CAGE SIZE: It is recommended that you offer your birds a good sized cage. Small finches need just as much room as the larger birds. Finches are active and require exercise to remain fit and healthy. The recommended ratio for permanent living quarters per 5" finch is 18 high X 32 wide X 15 space. The height isn't necessarily as important as the width. Width is for flying exercise space from perch to perch. The bird should fly, not hop, to each perch. The larger the cage, the more surface area, the happier the bird, and the less often you have to clean it. You can make a real nice nature habitat. Taller cages aren't that beneficial to finches.  Most hang around the top perches anyway so tall cages aren't a plus. They'll just poop on everything below. Exercise will prolong the life of any bird you own. The larger birds can tend to get bored and can pluck their feathers out because of boredom or lack of activity or wanting to breed. Of course, you will have to go with a larger cage with stronger bars for such birds. Check with your bird club for the different sizes each of these birds require.

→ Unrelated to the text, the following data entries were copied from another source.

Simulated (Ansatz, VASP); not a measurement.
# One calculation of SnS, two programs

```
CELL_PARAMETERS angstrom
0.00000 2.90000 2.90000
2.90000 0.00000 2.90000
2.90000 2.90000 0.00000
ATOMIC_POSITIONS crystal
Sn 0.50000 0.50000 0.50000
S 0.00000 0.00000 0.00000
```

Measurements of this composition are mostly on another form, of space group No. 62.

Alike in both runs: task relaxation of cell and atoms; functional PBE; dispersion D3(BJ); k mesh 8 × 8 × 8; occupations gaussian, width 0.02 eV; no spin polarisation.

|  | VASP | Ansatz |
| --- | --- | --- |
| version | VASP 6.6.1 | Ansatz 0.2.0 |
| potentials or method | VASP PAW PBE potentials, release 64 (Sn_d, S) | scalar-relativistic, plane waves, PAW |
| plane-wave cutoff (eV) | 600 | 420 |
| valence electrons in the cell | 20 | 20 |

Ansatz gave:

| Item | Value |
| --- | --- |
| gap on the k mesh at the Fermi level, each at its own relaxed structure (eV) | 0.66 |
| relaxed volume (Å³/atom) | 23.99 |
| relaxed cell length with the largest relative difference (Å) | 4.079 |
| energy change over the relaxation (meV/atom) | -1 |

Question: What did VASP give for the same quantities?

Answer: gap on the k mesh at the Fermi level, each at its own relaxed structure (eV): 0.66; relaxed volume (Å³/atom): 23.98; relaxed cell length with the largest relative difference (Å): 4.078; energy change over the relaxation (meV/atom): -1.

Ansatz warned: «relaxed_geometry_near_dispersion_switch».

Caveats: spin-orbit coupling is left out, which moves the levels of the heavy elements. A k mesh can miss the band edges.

PERCHES: Perches for finches should be placed strategically next to food cups, not on top of them. There should be a minimum of 2 perches in a cage. They should be placed far enough away from the sides of the cage so the bird's tail feathers won't brush up against the cage. Swings can be another accessible perch. If you have a large cage, make sure you have enough perches so that  bickering over perch space won't be a problem. Always clean these items at least once a week. Small birds use their perches as napkins; wiping their beaks on a filthy surface is not good. Make sure the size of the dowel or plastic perch is the correct size for the bird's feet. Oversized perches can cause the toe nails to curl. Ask a Bird Club member to assist you in picking out a correct size perch.

SEED AND WATER CUPS: Perhaps the best location in a cage for food cups would be inside, in the center, where it is least likely for uneaten seeds and empty hulls to be sprayed all over the floor of the room. Sometimes this is not possible. Some cups come with hoods - these are good, to protect from droppings or the seeds from being thrown out. Other feeders act as seed dispensers - they hang on the outside of the cage and are reinforced with a wire clip or chain. These unload seed with gravity upon demand. Watch the wires and clips, though - nothing sharp should protrude into the cage. Make sure your bird is not the type that figured out how to unload all the seed. The Canary is famous for that. This will not make you happy.

OVERALL HEALTH: A good birdkeeper is an informed person. Your birds will live longer and you'll be happier too. Listening to your bird sing can brighten what was turning out to be a ugly day. It's a hobby, a distraction from work and can be used as a relaxing tool. Yes, birds can be messy, but what isn't?